In fact, the Big Ten does just fine year after year—in the early New Year's Day bowls that no one remembers. (It's the big games that have been the embarrassments.) Over the past dozen seasons, the Big Ten is now 13-11 against the SEC in the Outback and Capital One bowls. That is a winning record over a significant time span against upper-level SEC teams in SEC country. …

Another myth that needs to die: the belief that Big Ten teams are boring and stuck in the Stone Ages strategically. Northwestern put on arguably the most entertaining bowl performance since Boise State's classic Fiesta Bowl victory over Oklahoma following the 2006 season.

It's a delightful novelty when someone actual forms an opinion based on data coming into his senses.

Etc.: Three Penn State blogs consolidate into one borg blog. DocSat with sympathy for Colt McCoy. I would also like to extend sympathy to everyone who watched that eye-bleeding game in which both coaches seemed determine to out-caveman each other after the McCoy injury.

Is there a space ray of some variety that explains this? Mark my words: sometime in the next couple years Jim Tressel will be revealed as a Bond villain whose nefarious plot was to create and deploy some sort of negative PR black hole in Ann Arbor.

Unlike all other Bond villains, his plan has been wildly successful. It took freshly minted Michigan athletic director Dave Brandon two days to land a tiny cameo on the Colbert Report in the midst of a segment on Domino's ballsy decision to admit that their core product is terrible:

www.colbertnation.com

Getting hired as Michigan AD opens the floodgates. By this time next week Brandon will see a real estate deal go sour, various critical members of the athletic department leave for Arkansas, and a pack of velociraptors with digital recorders tear his tasty flesh into long, delicious strips.
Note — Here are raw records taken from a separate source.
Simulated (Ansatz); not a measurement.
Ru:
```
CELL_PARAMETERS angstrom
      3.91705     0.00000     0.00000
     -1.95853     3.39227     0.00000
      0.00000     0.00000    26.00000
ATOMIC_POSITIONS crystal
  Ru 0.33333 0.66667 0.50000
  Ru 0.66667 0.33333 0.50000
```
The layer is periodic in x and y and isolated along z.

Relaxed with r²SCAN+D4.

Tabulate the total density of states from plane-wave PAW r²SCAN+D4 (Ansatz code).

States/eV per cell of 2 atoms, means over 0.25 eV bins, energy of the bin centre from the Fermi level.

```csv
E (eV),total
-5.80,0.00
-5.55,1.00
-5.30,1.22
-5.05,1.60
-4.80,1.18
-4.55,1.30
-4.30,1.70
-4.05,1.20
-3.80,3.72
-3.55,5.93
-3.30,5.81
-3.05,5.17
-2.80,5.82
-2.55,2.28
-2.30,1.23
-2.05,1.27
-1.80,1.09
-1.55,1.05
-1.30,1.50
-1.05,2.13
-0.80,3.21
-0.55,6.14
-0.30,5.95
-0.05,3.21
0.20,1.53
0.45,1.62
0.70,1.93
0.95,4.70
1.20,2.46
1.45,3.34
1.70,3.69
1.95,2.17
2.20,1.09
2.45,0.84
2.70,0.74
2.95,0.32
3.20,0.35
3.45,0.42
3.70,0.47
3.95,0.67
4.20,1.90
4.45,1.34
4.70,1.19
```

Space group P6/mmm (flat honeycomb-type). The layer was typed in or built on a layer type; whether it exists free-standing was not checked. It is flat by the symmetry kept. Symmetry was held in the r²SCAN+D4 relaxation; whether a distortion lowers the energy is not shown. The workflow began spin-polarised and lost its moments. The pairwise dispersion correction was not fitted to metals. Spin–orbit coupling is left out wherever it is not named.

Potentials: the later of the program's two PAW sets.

Mmmm. Athletic director velociraptor horror bacon.

At least Brandon is well versed in admitting that the core product is a shambolic mess and taking steps towards actual pizza, be it in food or bowl game varieties.

It begins. Black Heart Gold Pants promises "more on this later," which causes a slight tingle in my tingly bits. This is for real, people. It's for real.

leman-stanzi

Yes. This is happening.

Time to call Charles Atlas. Yesterday on the Sporting Blog I pointed out that the Big Ten's bowl performance was somewhere between good and outstanding, depending on whether you want to take peripherals like yards into account, and asked anyone else who writes about college football to notice. Whether they will is yet to be seen.

In the course of it I linked to Rutgers blog Bleed Scarlet's sarcastic reaction to the Big Ten expansion hoopla in an effort to prove just how much crap the Big Ten has been fielding since Ohio State faceplanted against Florida three years ago. When a team whose main accomplishment in the 141 years since it played in the first college football game has been not ceasing to exist is talking smack, you have an image problem that goes beyond rational discussion.

And indeed, Bleed Scarlet notes the post and responds with one of its own that ends like so:

Even if Michigan ever does improve to the point that Big Ten football isn’t a national punchline, the conference as a whole can never fairly receive enough ridicule and disrespect.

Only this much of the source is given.